Re: [net-next PATCH v2 5/8] net: Track start of busy loop instead of when it should end
From: Eric Dumazet
Date: Fri Mar 24 2017 - 00:28:32 EST
On Thu, 2017-03-23 at 20:42 -0700, Alexander Duyck wrote:
> On Thu, Mar 23, 2017 at 6:24 PM, Eric Dumazet <eric.dumazet@xxxxxxxxx> wrote:
> > On Thu, 2017-03-23 at 14:37 -0700, Alexander Duyck wrote:
> >> From: Alexander Duyck <alexander.h.duyck@xxxxxxxxx>
> >>
> >
> >> The last bit I changed is to move from using a shift by 10 to just using
> >> NSEC_PER_USEC and using multiplication for any run time calculations and
> >> division for a few compile time ones. This should be more accurate and
> >> perform about the same on most architectures since modern CPUs typically
> >> handle multiplication without too much overhead.
> >
> >
> > busy polling thread can be preempted for more than 2 seconds.
>
> If it is preempted is the timing value even valid anymore? I was
> wondering about that. Also when preemption is enabled is there
> anything to prevent us from being migrated to a CPU? If so what do we
> do about architectures that allow drift between the clocks?
>
> > Using usec instead of nanoseconds gave us 3 orders of magnitude cushion.
>
> Yes, but the problem is we also opened up an issue where if the clock
> was approaching a roll-over we could add a value to it that would put
> us in a state where we would never time out.
If you believe there is a bug, send a fix for net tree ?
I really do not see a bug, given we use time_after(now, end_time) which
handles roll-over just fine.
>
> > We do not need nsec accuracy for busy polling users, if this restricts
> > range and usability under stress.
>
> Yes and no. So the standard use cases suggest using values of 50 to
> 100 microseconds. I suspect that for most people that is probably
> what they are using. The addition of preemption kind of threw a
> wrench in the works because now instead of spending that time busy
> polling you can get preempted and then are off doing something else
> for the entire period of time.
That is fine. Busy polling heavy users are pinning threads to cpu, and
the re-schedule check is basically a way to make sure ksoftirqd will get
a chance to service BH.
>
> What would you think of changing this so that instead of tracking the
> total time this function is active, instead we tracked the total time
> we spent with preemption disabled? What I would do is move the
> start_time configuration to just after the preempt_disable() call.

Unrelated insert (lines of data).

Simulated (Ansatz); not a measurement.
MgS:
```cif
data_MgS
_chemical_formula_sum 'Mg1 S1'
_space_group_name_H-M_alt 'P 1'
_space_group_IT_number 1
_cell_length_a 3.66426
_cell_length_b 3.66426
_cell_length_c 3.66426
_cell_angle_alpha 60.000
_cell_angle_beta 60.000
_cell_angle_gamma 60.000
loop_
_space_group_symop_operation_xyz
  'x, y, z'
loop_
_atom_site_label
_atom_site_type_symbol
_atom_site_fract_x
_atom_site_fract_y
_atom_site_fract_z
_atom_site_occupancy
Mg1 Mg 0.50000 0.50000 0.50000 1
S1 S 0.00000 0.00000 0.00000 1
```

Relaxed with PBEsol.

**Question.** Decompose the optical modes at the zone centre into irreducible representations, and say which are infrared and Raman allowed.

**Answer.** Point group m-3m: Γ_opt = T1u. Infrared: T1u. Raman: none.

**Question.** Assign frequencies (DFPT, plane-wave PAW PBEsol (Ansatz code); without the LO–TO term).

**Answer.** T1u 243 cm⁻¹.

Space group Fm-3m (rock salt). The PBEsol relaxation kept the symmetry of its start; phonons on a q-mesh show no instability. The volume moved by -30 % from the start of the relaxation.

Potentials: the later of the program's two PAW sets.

> Then if we end up yielding to another thread we would just reset the
> start_time when we restarted instead of trying to deal with all the
> extra clock nonsense that we would have to deal with otherwise since I
> don't know if we actually want to count time where we aren't actually
> doing anything. In addition this would bring us closer to how NAPI
> already works since it essentially will either find an event, or if we
> time out we hand it off to the softirq which in turn can handle it or
> hand it off to softirqd. The only item that might be a bit more
> difficult to deal with then would be the way the times are used in
> fs/select.c but I don't know if that is really the right way to go
> anyway. With the preemption changes and such it might just make sense
> to drop those bits and rely on just the socket polling alone.
>
> The other option is to switch over everything from using unsigned long
> to using uint64_t and time_after64. Then we can guarantee the range
> needed and then some, but then we are playing with a u64 time value on
> 32b architectures which might be a bit more expensive. Even with that
> though I still need to clean up the sysctl since it doesn't make sense
> to allow negative values for the busy_poll usec to be used which is
> currently the case.
>
> Anyway let me know what you think and I can probably spin out a new
> set tomorrow.
Leave usec resolution, I see no point switching to nsec, as long we
support 32bit kernels.
If you believe min/max values should be added to the sysctls, because we
do not trust root anymore, please send patches only addressing that.
Thanks.